Michelle Good's acclaimed novel Five Little Indians looks at the legacy of residential schools
Five Little Indians is on the Canada Reads 2022 longlist
This interview originally aired on May 9, 2020.
Michelle Good has been thinking about the impact of residential schools since she was a child. The Cree writer and lawyer is a member of the Red Pheasant Cree Nation in Saskatchewan and both her mother and grandmother survived residential school.
Five Little Indians, her debut novel, chronicles the desperate quest of these residential school survivors to come to terms with their past and, ultimately, find a way forward. The novel was one of the top 10 bestselling Canadian books of 2021.
Five Little Indians won the 2020 Governor General's Literary Award for fiction and the 2021 Amazon Canada First Novel Award. It was also on the 2020 Scotiabank Giller Prize longlist and the the 2020 Writers's Trust Fiction Prize shortlist.
Five Little Indians is on the Canada Reads 2022 longlist. The panellists and the books they choose to champion will be revealed on Jan. 26, 2022. The debates will take place March 28-31, 2022.
Good spoke to The Next Chapter about writing Five Little Indians.
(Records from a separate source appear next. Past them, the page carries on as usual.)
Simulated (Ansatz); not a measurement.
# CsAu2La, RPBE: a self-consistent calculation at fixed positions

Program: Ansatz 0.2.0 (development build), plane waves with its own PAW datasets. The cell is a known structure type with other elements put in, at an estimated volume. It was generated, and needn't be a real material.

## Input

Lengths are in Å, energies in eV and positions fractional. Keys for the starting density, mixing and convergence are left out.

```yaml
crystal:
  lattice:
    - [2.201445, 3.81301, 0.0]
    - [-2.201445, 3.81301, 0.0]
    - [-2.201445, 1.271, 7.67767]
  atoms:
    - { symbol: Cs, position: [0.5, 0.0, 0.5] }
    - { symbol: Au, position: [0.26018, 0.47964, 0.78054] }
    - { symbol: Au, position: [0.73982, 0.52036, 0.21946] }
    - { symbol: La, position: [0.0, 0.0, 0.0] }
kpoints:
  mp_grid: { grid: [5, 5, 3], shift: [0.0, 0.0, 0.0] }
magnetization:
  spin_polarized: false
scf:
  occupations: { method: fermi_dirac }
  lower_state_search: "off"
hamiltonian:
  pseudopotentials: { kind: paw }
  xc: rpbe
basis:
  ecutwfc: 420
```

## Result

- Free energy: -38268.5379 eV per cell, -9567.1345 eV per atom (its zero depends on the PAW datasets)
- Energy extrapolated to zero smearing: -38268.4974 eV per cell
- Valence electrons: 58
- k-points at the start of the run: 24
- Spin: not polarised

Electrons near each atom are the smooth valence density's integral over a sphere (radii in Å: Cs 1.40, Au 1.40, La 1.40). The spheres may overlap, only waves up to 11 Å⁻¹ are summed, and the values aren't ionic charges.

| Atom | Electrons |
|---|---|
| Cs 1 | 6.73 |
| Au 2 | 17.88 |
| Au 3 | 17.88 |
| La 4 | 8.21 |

Fiction based on real life
"My mother is a residential school survivor, as is my grandmother and cousins. I started writing this story in the 1990s. I think the seed really took shape really came to me when I was practicing law and I was representing survivors of residential schools. I was realizing just how much Canadians or Canada at large doesn't understand the impact of how these individuals suffered because of their attendance at these schools.
It occurred to me that this needed to be told as a story — as something that people could engage in — with more ease than a factual diatribe.
"The thing that I was observing was that we could communicate the facts of the number of children that were forced to attend school and the manner in which they were forced to attend school.
"It occurred to me that this needed to be told as a story — as something that people could engage in — with more ease than a factual diatribe."
Reality and lived experience
"I am of mixed heritage. My mother is Cree; she married a non-Indigenous person at a time when that resulted in her losing her status and me being born without status. I grew up in a non-Indigenous environment.
"The way that my mother communicated about residential school is she spoke about it as being boarding school. But as I was growing up in a non-Indigenous context — and reading British stories about boarding school — the concept was something that was very different in my mind.
My mother is Cree; she married a non-Indigenous person at a time when that resulted in her losing her status and me being born without status.
"As I got a little bit older, my mother started telling stories to me and it was shocking. The one that stuck with me and is represented in some ways in the novel is a story about a little girl hemorrhaging to death from tuberculosis."
Lasting impacts
"These stories were told to me in a very matter-of-fact way. I was horrified by them and it set me on an inquiry about what happened to my mother. I began to think about how that resonates in a person's life — how it resonates through the generations and how it resonates today in our communities in virtually every respect.
There was never an intention to write about the experiences in the school, except as backdrop for what it's like for these people when they leave the school.
"There was never an intention to write about the experiences in the school, except as backdrop for what it's like for these people when they leave the school.
I wanted to paint a picture of what it was like to be taken from your family — and to be brought back into the world with no support — while you are suffering and struggling under profound traumatic impact."
Michelle Good's comments have been edited for length and clarity.